05 Right
to place

Over decades of making place, Pratap Nagar’s residents have come to feel a strong right to place. So JVLR drew protest on many grounds: inadequate consultation and information at each stage; fear of adverse environmental impacts; inadequacies of resettlement tenements at the time of moving in.

Resident activists even protested for proper implementation of the plan when homes were partly demolished for the service road but were illegally occupied by politically connected miscreants for commercial activities! The protests followed traditions of democratic citizenship. Letters were written, meetings were held with the state and negotiations attempted. When that failed, direct action followed, again peacefully, but could have violent outcomes for protesters.

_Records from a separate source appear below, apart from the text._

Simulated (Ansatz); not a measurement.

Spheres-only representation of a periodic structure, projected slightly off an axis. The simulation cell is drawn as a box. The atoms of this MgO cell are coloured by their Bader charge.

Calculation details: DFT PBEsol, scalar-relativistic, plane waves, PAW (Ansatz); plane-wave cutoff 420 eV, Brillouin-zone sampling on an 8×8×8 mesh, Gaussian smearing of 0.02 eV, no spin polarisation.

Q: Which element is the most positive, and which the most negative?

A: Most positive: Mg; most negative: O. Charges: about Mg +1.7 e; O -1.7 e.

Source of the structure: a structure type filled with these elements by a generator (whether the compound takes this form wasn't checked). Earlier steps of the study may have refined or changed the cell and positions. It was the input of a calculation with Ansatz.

The common toilets of three chawls in Pratap Nagar were allegedly demolished without notice on March 24, 2006 to clear the path for road construction. In anger, residents staged a rasta roko (road block) on JVLR. Women protestors recalled the demolition over a decade later like this:

What was the agitation for? Men, they can go anywhere to relieve themselves but girls, women, where will they go?

There were 14 toilets, seven for men and seven for women. In the road plan, these toilets were barriers. One day before demolition they came and said that they will first build new toilets, then they will demolish old ones. Next day they came with vehicles.

That day I was going to the toilet, and I saw the bulldozer from a distance and came running towards my house. My son, who was in class eleven, was standing there. In front of our eyes, they razed the toilet to the ground.

They had told us that they will not break it but when the bulldozer came they took it in reverse gear and smashed right into the toilet. All of us were shouting asking them to stop it, but they did not.

They had told us that they will build alternative toilets but they did not. Even after the demolition people gathered around them. Even at that time they said that they will get mobile toilets. Nothing like that happened for the next two days. In such a situation, tell us, what other option do we have but to protest?’

Finally, MMRDA officials found some space very close by and built a community toilet to replace the demolished one. Residents believe that without the protest they would have been left to deal with the loss of infrastructure by coping with it.

But the protest had its costs. Though the protest was peaceful, police launched a lathi charge and arrested and later released nineteen men and women, after filing a case. No court hearing has been held for the last fourteen years as the case drags on.